On Fri, 7 May 2010, Zhang, Xiantao wrote:
>
> >>>
> >>> Also there are two gtsc_khz AFAICT: d->arch.tsc_khz and
> >>> d->arch.hvm_domain.gtsc_khz, why hvm guests have their own separate
> >>> record of the guest tsc frequency, when they never actually change
> >>> it?
>
> The latter one is only used for save/restore and migration to record the
> guest's expected TSC frequency. Thanks!
> Xiantao
>
This is my proposed fix: I am removing the tsc_scaled variable that is
never actually used because when tsc needs to be scaled vtsc is 1.
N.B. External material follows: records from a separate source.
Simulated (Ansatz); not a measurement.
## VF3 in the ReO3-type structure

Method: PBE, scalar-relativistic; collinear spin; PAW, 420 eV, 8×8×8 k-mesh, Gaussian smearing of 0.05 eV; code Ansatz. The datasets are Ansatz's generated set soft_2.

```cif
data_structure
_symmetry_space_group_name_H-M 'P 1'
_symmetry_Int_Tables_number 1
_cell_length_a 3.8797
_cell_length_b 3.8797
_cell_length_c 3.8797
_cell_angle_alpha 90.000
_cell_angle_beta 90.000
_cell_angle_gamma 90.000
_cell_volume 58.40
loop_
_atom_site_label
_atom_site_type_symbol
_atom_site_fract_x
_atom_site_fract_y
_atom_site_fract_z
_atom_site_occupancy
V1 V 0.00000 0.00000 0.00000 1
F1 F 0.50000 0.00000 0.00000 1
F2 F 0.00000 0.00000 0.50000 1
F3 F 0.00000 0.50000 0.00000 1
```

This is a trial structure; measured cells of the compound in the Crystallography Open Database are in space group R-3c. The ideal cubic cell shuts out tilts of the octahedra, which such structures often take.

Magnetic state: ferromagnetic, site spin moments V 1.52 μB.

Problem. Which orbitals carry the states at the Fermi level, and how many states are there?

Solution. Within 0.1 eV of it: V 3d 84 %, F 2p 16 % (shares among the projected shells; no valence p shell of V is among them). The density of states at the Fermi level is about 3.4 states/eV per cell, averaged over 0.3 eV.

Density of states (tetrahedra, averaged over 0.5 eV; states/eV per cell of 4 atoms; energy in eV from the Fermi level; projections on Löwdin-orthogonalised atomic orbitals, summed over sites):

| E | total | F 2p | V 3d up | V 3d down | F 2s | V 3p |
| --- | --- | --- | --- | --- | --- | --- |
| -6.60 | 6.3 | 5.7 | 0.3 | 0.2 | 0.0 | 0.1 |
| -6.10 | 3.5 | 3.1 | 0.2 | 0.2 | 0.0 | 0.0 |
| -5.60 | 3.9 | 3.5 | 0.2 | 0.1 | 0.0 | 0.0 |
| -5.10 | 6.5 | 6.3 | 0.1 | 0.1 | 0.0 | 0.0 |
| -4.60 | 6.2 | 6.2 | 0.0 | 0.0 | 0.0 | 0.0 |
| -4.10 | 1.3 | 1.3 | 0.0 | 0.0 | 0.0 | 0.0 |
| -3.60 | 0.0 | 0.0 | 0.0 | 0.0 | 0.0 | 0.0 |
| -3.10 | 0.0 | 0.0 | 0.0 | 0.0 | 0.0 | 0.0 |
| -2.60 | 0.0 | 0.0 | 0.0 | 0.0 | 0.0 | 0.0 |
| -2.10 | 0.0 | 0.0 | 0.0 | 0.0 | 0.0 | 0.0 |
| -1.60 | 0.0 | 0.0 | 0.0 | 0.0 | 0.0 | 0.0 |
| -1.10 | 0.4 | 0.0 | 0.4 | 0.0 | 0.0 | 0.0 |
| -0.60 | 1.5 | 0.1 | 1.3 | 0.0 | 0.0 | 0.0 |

I am also making this more explicit in tsc_set_info.
I am also removing hvm_domain.gtsc_khz that is a duplicate of
d->arch.tsc_khz.
I am using scale_delta(delta, &d->arch.ns_to_vtsc) to scale the tsc
value before returning it to the guest like in the pv case.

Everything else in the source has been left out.